RACHEL MARTIN, HOST:

April is National Poetry Month here in the United States. But in Japan, poetry is also big this time of year when a popular poetry contest sweeps the country. It offers modest prizes and absolutely no fame whatsoever. Entries are by pen name only, but the event is as closely watched as a celebrity sighting or a speech by the prime minister. Competitors use a style of verse that is virtually unknown outside Japan. Lucy Craft looked for rhyme and reason behind the country's love affair with this special style of poetry.

(SOUNDBITE OF POETRY READING)

UNIDENTIFIED WOMAN #1: (Japanese spoken).

LUCY CRAFT, BYLINE: To outsiders, this event near Tokyo is nothing short of bizarre, more like a Sunday bingo game in Queens than a poetry reading.

UNIDENTIFIED WOMAN #1: (Japanese spoken).

CRAFT: Seventy men and women, middle-aged and older, sit rapt as a reader delivers one poem after another out of hundreds submitted.

UNIDENTIFIED WOMAN #1: (Japanese spoken).

(APPLAUSE)

CRAFT: Every once in a while, a buzz of admiring murmurs and for a particularly finely executed turn of phrase, a quick round of applause.

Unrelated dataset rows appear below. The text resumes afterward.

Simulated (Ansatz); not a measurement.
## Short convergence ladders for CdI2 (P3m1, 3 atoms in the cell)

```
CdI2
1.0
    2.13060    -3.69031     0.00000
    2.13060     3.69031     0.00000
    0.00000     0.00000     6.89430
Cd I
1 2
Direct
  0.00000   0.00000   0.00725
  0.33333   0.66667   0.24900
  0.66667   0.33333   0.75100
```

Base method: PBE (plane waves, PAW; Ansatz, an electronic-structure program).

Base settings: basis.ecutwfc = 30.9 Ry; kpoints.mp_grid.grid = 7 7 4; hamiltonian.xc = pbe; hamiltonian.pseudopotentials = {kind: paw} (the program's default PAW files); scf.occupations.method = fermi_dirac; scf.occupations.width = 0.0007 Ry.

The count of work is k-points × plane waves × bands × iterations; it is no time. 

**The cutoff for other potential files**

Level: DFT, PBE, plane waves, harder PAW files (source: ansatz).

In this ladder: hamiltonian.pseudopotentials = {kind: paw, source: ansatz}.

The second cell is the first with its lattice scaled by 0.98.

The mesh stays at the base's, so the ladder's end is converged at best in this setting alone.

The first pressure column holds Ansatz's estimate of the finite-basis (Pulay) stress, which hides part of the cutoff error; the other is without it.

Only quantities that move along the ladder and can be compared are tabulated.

UNIDENTIFIED WOMAN #1: (Japanese spoken).

(APPLAUSE)

CRAFT: A monthly meeting of Tokyo's biggest senryu poetry club has come to order. Like it's better known cousin, haiku, senryu is just three spare lines and 17 syllables long, with the same five-seven-five syllable combination pleasing to Japanese ears. But if haiku is couture, senryu is casual Friday. While haiku is meant to extol nature, senryu is aimed squarely at every man in the foibles and emotions of daily life. The poems are often profound.

UNIDENTIFIED MAN #1: (Reading) With passing of time, even the muddy water regains clarity.

CRAFT: Senryu can be poignant, like this poem setting the misery of the 2011 tsunami against the tableau of cherry blossoms.

UNIDENTIFIED WOMAN #2: (Reading) Ever since then, the hue of springtime will never be as pink.

CRAFT: But many are simple slices of everyday life.

UNIDENTIFIED MAN #1: (Japanese spoken).

WOMAN #2: (Reading) Like a treble clef, speared on its score. Forkful of pasta.

CRAFT: This one was written by retired noodle shop owner and poetry club member Yoshio Maruyama (ph). He's been writing senryu for most of his adult life.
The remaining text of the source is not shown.